Continuing its content-cleanup efforts, Facebook is
taking additional steps to curb “cloaking” on its platform.
Cloaking is a malicious tactic used by bad actors to circumvent ad and content review checks. Often, it sends users to
websites and content that violates Facebook’s community standards and ad policies.
“Over the past few months, we have removed thousands of these offenders from the platform
and continue to ramp up our enforcement,” a company spokeswoman said on Wednesday.
“Bad actors who use cloaking are financially motivated and direct people to sites that
promote diet pills, pornography and muscle-building scams,” she said.
Going forward, advertisers and pages caught cloaking will receive a ban from the platform.
Facebook is
employing artificial intelligence for its anti-cloaking initiative. The tech titan has also expanded its human review processes to better identify, capture and verify cloaking.
“We can now better observe differences in the type of content served to people using our apps, compared to our own internal systems,” Rob Leathern and Bobbie Chang, a
product management director and software engineer at Facebook, noted in a co-authored blog post.

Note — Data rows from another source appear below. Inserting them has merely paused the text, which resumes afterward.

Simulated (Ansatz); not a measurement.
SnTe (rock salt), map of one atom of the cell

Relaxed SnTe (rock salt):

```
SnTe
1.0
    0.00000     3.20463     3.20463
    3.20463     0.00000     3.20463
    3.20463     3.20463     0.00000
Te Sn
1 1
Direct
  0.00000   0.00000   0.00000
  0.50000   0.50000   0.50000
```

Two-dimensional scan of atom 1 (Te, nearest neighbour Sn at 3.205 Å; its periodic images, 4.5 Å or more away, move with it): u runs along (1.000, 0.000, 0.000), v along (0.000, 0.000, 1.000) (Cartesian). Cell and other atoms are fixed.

By its own account, Facebook is getting better at spotting spam, bogus accounts, fake news and
con jobs.
“We’ve made improvements to recognize these inauthentic accounts more easily by identifying patterns of activity … without assessing the content itself,”
Shabnam Shaik, a technical program manager on Facebook’s Protect and Care Team, recently noted.
Along with curbing dubious content, Facebook has also recently promised to be more
transparent with buyers about where their ads run on the network.
As part of that effort, the company recently began letting a select group of advertisers see a list of potential publisher
destinations. Facebook plans to offer the feature to all its Audience Network partners before the end of the year.
The tech titan also plans to let advertisers apply their block lists at the
account level. Beginning with Audience Network and Instant Articles, the option should be extended to in-stream ads on Facebook later in the year.
Soon, Facebook plans to allow Audience
Network partners to specify what types of placements -- whether in-stream or native -- they want their video campaigns to run in through an opt-out format.
At present, Facebook already offers
several ways for brands to determine where their ads run. They can always opt-out of Instant Articles, Audience Network or in-stream ads on Facebook, as well as exclude delivery of their ads to
sensitive categories -- like dating and gambling.